Three cheers for the librarians who look after us, whether we know it or not. As a student, teacher, researcher, and citizen I work with a wide range of information resources everyday. Whether I step into a library building or not, a large proportion of those resources are available to me because librarians work to make them available to me. Even when I use resources that come to me without the direct intervention of librarians and library staff, I am benefiting from the worlds of education, research, and democratic governance, including values of access and privacy, that librarians work hard to foster and defend everyday. I cannot say thank you enough for their work.

In his round up on “Anthropology and Open Access” (dealing with HR 3699 and SOPA), Jason Antrosio at Anthropology Report has kindly cited my comment on Ryan Anderson’s Savage Minds post on these themes. Under my own by-line, here is what I said in response to Ryan’s post. (Ryan is the Savage Mind who kindly interviewed me on OA issues in anthropology a while back.)

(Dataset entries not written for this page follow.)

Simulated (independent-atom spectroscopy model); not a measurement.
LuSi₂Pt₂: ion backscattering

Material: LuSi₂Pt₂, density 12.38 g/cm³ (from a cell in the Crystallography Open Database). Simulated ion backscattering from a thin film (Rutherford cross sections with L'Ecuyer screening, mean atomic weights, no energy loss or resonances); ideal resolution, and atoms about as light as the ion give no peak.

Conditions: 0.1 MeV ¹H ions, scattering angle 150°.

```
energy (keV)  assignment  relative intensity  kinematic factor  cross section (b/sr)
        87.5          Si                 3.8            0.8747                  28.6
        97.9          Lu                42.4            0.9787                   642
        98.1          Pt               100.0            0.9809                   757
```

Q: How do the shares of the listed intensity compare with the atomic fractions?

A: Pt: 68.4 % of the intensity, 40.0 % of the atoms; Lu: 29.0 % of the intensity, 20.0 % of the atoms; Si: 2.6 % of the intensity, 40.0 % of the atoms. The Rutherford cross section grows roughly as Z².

It is crucial that faculty and graduate students are part of the push back (against SOPA and HR 3699) for a number of reasons. One of which is that we need, in doing so, to give the librarians a morale boost. They have been fighting for us on this front for decades with too few of us knowing or caring about it. They have been getting tired, really tired. The way that, on this one, faculty and graduate students have been unusually vocal, has been encouraging to them. We need their help. Keep it up.

Thankfully tons of smart people have been explaining the problems with H.R. 3699 and SOPA. I could list links all day. If you do not yet know about these issues, dive in quickly and get them figured out.